So I screamed. I cried and I let that anger out of me.

It wasn’t words. It wasn’t language. Just a raw, desperate sound rising up out of me which cut through the noise of the playground. I was then mocked, ridiculed and laughed at while the kids pointed at me - that obviously made everything worse and I ran - I blindly ran away from the teachers and the kids and made my way around the school building and I hid.

I remember the noise dying down around the school as the break time ended and I could hear the footsteps of Mr Anderson (the headteacher) as he marched around the school grounds looking for me - Mr Anderson was my mums headteacher and at the time, Mrs Vernon was my teacher - she has also been my mums teacher - they'd been at that school for well over 10-15 years and it was more like an institution.

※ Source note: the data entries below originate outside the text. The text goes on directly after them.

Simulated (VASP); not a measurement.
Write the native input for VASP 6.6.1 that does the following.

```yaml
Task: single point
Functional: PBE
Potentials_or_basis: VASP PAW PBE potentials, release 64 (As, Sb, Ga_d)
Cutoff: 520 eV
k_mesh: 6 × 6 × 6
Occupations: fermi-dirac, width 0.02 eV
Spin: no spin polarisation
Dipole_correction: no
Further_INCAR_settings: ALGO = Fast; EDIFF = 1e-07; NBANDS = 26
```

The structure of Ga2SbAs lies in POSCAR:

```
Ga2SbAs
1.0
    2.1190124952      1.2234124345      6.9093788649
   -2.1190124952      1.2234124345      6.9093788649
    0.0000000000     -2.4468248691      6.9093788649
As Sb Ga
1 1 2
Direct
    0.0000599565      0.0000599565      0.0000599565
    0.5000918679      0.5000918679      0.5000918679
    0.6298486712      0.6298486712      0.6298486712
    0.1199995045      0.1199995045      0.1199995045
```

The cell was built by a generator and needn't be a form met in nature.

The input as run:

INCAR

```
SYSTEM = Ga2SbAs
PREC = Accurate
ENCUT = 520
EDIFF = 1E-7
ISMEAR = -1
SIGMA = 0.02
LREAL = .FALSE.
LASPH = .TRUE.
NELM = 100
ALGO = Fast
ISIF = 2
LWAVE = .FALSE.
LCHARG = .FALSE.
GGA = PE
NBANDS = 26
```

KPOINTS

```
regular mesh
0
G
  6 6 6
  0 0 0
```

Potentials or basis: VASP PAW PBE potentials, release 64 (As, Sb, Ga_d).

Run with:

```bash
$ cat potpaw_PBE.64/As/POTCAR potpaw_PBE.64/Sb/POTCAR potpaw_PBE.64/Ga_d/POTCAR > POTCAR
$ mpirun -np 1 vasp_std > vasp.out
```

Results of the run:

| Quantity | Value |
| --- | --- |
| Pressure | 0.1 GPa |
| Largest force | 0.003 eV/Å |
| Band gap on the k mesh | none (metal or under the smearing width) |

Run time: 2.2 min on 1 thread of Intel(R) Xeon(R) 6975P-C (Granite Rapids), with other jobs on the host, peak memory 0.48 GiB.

I ran from the school that was meant to feel familiar, the same school my mum had walked through years before, with some of the same teachers who had taught her - but it was completely alien to me. My dad had just left us and my whole world was crumbling down - I hated school as I had no confidence in who I was anymore and I didn't want to be there, hence the running.

The thing is - I felt invisible in that school. Even then, back in the summer of 1988 - I hated not being seen or heard and the frustration would manifest itself in an emotional outburst.

I mean, the whole school experience wasn't all bad - I made friends, it was the 80's - there were computers just arriving in school which the teachers knew nothing about. I remember being hauled out of a primary school classroom to go and help fix a BBC Electron computer because I was one of the only kids in the school who knew how to load a floppy disk and get the programs running - madness.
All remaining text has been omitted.